Search data can be valuable in (at least) 3 ways:

-historical data provides huge scale of information well beyond what you can get from the current data set. This is true for figuring out searcher intent, spam patterns, etc. It’s quite possible Bing won’t benefit from the scaled historical data because Yahoo search is on entirely different infrastructure and there may be no way to import it into their existing historical data storage mechanisms.

-Current searcher data provides lots of things at scale — an indication of current trends and interests (a sudden spike in a topic can feed into what should trigger news results in web search, for instance), searcher intent, etc. It would absolutely benefit Microsoft to have 4-5 times the search volume for this.

-Experimentation. Varian says Microsoft could do experiments just as easily as Google does, but a 1% experiment at Google is going to provide substantially more data than a 2% experiment at Microsoft’s current volume levels.

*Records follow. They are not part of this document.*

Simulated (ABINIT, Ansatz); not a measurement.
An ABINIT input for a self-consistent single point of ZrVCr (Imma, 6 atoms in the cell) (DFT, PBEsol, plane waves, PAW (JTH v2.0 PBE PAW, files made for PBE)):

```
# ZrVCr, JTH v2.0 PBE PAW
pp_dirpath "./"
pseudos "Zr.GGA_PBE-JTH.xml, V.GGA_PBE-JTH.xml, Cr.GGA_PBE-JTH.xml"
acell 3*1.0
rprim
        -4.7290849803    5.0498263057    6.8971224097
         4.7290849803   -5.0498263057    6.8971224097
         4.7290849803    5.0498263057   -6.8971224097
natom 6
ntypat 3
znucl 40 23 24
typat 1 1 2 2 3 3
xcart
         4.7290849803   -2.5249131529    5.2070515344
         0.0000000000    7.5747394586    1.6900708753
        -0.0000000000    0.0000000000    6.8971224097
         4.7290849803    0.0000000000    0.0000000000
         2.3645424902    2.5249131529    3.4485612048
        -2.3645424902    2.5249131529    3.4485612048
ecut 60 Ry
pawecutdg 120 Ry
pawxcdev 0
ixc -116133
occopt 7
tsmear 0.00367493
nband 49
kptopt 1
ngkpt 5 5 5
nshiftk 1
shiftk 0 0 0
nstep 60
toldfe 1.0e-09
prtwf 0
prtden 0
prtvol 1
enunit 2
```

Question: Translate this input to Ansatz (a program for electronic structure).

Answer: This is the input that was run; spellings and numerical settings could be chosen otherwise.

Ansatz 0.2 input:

You can see the difference in data value based on searcher volumes with the keyword research tools the engines provide Compare the data you get from Google’s adwords keyword tool and Microsoft’s adCenter Excel plugin. In many cases’s, Microsoft’s data is too small to be useful.



Tim Cohn,

Until the get their scale together, look for more Microsoft, Madison Avenue and Advertising Industry funded “Online Display Advertising is the way” “studies” to tout the virtues of online display advertising.



nickstamoulis,

One thing that comes to my mind is what if the Bing search growth (increases up from 5%) moves users from Yahoo! and not Google, which is a very good possibility…



Alistair Lattimore,

I think there is merit in the comment about Google being habitual. However, I’ve been using MSN, Yahoo! and now Bing for search to keep tabs on things and I continue to go back to Google because, for me – the quality of their results are better. If Bing lifts their game on that front, with the push from Microsoft in advertising and exposure from the Yahoo! deal – it’ll be another reason for people to consider breaking their existing search habit.